Learning to Read through Poetry

Prompt from Maureen Millea Smith. Take a poem or writing and tell us what it means to you.


Out of the night that covers me,
Black as the pit from pole to pole,
I thank whatever gods may be
For my unconquerable soul.

In the fell clutch of circumstance
I have not winced nor cried aloud.
Under the bludgeonings of chance
My head is bloody, but unbowed.

Beyond this place of wrath and tears
Looms but the Horror of the shade,
And yet the menace of the years
Finds and shall find me unafraid.

It matters not how strait the gate,
How charged with punishments the scroll,
I am the master of my fate,
I am the captain of my soul.


When I was just learning to read, I would sneak out to our farmhouse utility room where my older siblings would have left their school books. When I was in first grade, my oldest sister was a senior in high school, and there would have been a Koyama junior, sophomore, freshman, 9th, 6th, 4th grader and me at 1st grade.

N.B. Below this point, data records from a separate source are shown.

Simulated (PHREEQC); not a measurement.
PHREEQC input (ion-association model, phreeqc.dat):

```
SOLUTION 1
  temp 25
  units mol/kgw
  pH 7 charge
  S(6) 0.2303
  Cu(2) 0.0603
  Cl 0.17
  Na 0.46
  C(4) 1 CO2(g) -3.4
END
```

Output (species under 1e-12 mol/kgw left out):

School was a fascinating experience for me—I didn’t know any kid on my first day. Sheri Imer’s mom and my mom knew each other, so they introduced us and we went out to play. Sheri was my first friend in first grade. We remained friends throughout school. She later became my sister-in-law. In first grade Margie Kerrick was so smart she could already tell time—the numbers on the clock were still a mystery to me. We said the Pledge of Allegiance every morning. There was a picture of George Washington in the front of the class. Susan Kerrick (Margie’s cousin) was called on to count to 100. I envied her so much.

In the front of class there were boxes filled with reading cards. It was the SRA reading program, and there was a race to finish the SRA cards. I can’t remember exactly how the cards worked but after completing a booklet we would go up to Mrs. Fisher and she would check a box next to our names and we could get another booklet. Trying to be the first to finish a series of cards was a great motivator to me. I learned to read as I raced to win.*

We didn’t have a lot of books at home. My mom belonged to a mail order book club where she joined for a dollar and received ten books in the mail. Then she had to pay for a book once a month. She got “The Invisible Man”, “Giant”, and more that I can’t remember. For years she would get Readers Digest Condensed Books, also through the mail, that I would devour in 5th through 12th grades. Mom and Dad bought The World Book Encyclopedias from a door-to-door salesman. The encyclopedias had these amazing acetate pages of the human body that layered muscle onto bones, skin over muscle or you could peel skin off the muscles, muscles off the bones, depending on if you paged forward or backwards.

So, sometimes in the morning, I would sit on top of the cool washer and dryer, forage through my brothers’ and sisters’ books, trying to uncover new reading material. They had these thick literature books—the red one was English Literature, the gray one was American Literature. The books were worn from years of being passed down from class to class. There was a legend about my dad’s signature in a book that showed up in one of my sibling’s class. I would page through these tomes looking for things I could read. Most of it was way above my level—anything with really long sentences I glossed over. But poetry I could get my head around. The sentences were short, rhythmic and flowing, unlike some of the complex prose in lengthy paragraphs.

Invictus was one of the first poems I ever read. The sentences were brief, most of the words (except for “unconquerable” and “bludgeoning”) were easy to sound out, and I thought I understood it, even though I didn’t. When it was my turn to recite a poem in class, I memorized Invictus and read it like a horse plowing through a field.  I was thrilled at the sound of the first lines and believed my soul to be unconquerable.

Now that I am old I realized that sometimes Shit Happens.  But in spite of that, to this day, “I am the master of my fate, I am the captain of my soul”.